Cocktails in a Can


Ryan Seng, 41, had been a bartender his entire adult life, most recently at Sacramento’s Grange, until he worked himself out of a job. He recently began producing a line of small-batch, canned cocktails called Can Can Cocktails. It’s not that the product has killed the demand for a good mixologist; Seng had to step down. Under California’s so-called “tied house” laws, he’s not allowed to bartend while manufacturing and wholesaling alcoholic beverages.

Why cocktails in a can?

“I just love cans. There’s something really great about a nice, cold can—especially if there’s a cocktail in it.”

Cocktails in a Can

Does the art of mixology translate to a can?

“There’s kind of a snobbery about cocktails,” Seng admits, “but it’s still math, and the nice thing about small batch is the ability to taste, tweak, and get it exactly where I want.” Seng says he became accustomed to mixing up batches of cocktails while at Grange. “It’s the same way we make our Old-Fashioned at Grange: in a big jar, and I add orange peels and bitters and let it sit for about a week. I just infuse instead of muddling.”

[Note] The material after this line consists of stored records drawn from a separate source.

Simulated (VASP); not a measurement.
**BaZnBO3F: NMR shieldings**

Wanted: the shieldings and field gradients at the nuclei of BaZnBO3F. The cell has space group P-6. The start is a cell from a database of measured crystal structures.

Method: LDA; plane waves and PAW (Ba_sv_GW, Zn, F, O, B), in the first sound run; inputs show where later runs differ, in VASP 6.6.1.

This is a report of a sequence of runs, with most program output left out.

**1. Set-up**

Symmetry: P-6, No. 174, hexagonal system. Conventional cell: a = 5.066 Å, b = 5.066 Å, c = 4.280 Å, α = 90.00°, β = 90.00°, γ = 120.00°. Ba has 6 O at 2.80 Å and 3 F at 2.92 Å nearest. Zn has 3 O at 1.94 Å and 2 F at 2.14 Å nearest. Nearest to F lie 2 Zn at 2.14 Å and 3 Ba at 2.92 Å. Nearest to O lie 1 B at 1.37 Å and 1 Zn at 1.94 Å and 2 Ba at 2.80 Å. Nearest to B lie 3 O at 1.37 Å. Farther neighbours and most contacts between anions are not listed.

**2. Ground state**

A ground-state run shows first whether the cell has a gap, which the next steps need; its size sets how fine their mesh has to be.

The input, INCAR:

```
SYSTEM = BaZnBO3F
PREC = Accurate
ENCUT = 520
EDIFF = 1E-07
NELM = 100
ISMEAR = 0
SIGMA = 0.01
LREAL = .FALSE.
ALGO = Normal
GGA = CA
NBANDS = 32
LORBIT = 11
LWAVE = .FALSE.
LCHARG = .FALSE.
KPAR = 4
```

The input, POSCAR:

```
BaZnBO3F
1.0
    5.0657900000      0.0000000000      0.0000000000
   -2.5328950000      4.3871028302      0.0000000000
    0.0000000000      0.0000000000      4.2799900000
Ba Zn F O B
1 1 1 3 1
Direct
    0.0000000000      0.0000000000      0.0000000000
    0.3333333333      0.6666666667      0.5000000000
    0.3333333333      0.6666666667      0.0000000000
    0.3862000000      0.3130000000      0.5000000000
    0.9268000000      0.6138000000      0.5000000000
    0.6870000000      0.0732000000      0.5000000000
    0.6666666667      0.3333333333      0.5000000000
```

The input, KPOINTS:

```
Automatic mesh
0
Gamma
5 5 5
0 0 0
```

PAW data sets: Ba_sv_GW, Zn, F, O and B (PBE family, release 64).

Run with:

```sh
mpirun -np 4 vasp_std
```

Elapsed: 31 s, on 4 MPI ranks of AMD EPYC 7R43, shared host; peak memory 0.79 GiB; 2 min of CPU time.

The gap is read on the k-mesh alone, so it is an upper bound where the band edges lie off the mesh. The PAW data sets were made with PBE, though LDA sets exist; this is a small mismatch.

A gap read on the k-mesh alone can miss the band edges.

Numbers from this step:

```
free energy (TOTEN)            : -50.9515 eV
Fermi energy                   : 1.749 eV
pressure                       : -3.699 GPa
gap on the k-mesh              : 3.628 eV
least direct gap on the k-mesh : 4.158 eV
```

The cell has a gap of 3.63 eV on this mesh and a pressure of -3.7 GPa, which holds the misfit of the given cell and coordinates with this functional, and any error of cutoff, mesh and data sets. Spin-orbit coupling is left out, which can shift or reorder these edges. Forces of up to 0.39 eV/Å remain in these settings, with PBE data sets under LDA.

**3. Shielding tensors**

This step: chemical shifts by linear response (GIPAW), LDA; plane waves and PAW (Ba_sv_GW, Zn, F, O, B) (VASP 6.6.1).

Where will Can Can be available?

“Golden 1 Arena is my first client, which is huge, and it’s totally freaking me out. It’s a place where people want high quality but want speed. Eventually, I want to sell four-packs at places like Raley’s.”

What’s the lineup?

Seng’s first cocktail, The 120, is made with vodka, raspberry, mint, lemon and soda. By the end of the year, he also plans to release cans of Boar’s Bourbon Root Beer, White Linen, Old-Fashioned and his favorite drink, gin and tonic.